$f$ function with $\nabla f=\bar{0}$

Solution 1:

Your application of the mean value theorem is not always valid as there is no reason why all the points on the line between $(a_1,a_2)$ and $(a_1,b_2)$ has to be in $D$. To close this loophole you need to use the missing ingredient. If $a,b\in D$ then since $D$ is connected we know there exists a smooth curve (see e.g. this answer) $\gamma(t):[0,1]\to D$ such that $\gamma(0) = a$ and $\gamma(1) = b$. You can now apply the mean value theorem to the function $g:[0,1]\to\mathbb{R}$ given by $g(t) = f(\gamma(t))$ to get the desired result:

$$f(b) - f(a) = g(1) - g(0) = g'(c) = \nabla f(\gamma(c))\cdot \gamma'(c) = 0$$

Also it's not stated that $f$ is differentiable, but since all partial derivatives $\nabla_i f = 0$ is continuous and $D$ is open this is guaranteed for all points in $D$ (see e.g. this question).

Solution 2:

Suppose $\nabla f=\left(\displaystyle\frac{\partial f}{\partial x},\displaystyle\frac{\partial f}{\partial y} \right)=(0,0)$.

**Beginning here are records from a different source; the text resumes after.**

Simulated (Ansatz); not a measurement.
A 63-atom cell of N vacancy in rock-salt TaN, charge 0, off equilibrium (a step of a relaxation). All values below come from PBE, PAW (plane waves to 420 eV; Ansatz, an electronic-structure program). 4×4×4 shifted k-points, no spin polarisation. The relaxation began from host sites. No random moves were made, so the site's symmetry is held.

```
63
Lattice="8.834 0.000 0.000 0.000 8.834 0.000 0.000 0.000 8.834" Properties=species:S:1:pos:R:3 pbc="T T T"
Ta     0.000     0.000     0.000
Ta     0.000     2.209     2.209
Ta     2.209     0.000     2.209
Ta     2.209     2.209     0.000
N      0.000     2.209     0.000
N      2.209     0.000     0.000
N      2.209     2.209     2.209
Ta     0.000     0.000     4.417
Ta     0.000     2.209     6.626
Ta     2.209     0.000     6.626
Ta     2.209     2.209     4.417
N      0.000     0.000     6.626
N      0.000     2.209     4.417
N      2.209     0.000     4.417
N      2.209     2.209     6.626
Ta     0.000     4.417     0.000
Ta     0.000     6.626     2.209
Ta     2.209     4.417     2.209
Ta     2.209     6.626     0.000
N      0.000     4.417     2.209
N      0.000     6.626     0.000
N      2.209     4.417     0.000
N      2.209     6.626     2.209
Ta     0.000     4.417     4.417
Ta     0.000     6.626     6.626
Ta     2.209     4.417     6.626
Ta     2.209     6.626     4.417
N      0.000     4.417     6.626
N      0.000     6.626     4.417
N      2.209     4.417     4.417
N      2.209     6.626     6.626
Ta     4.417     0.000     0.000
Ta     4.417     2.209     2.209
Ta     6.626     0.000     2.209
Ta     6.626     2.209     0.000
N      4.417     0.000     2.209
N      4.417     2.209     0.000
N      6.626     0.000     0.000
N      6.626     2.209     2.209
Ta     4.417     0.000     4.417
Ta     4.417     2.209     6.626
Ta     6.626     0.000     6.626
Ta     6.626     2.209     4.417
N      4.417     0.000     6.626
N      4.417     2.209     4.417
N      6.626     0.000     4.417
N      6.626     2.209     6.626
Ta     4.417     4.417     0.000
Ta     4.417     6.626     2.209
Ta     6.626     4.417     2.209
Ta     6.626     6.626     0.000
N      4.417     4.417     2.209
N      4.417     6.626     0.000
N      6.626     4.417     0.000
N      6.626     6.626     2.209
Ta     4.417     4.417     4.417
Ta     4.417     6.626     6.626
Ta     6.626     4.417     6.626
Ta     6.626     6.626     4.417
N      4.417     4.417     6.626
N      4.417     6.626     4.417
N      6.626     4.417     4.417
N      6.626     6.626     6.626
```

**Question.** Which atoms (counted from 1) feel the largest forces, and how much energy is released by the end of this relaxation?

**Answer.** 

$$ \frac{\partial f}{\partial x} = 0 \quad \Rightarrow \quad f(x,y)=A+g(y), $$ where $A\in \mathbb{R}$ and $g:\mathbb{R}\rightarrow \mathbb{R}$. Note that this only holds if $D$ is connected; e.g., if you consider $$f:]0,1[\cup ]1,2[\times \mathbb{R}\rightarrow \mathbb{R} \\(x,y)\mapsto\lfloor x \rfloor$$ it satisfies $\frac{\partial f}{\partial x} = 0$ but is not constant.

Then, we have $\frac{\partial f}{\partial y} =0= g'(y)$, therefore $ g(y)=B \in \mathbb{R} $. In summary $$ f(x,y)=A+B\in \mathbb{R} $$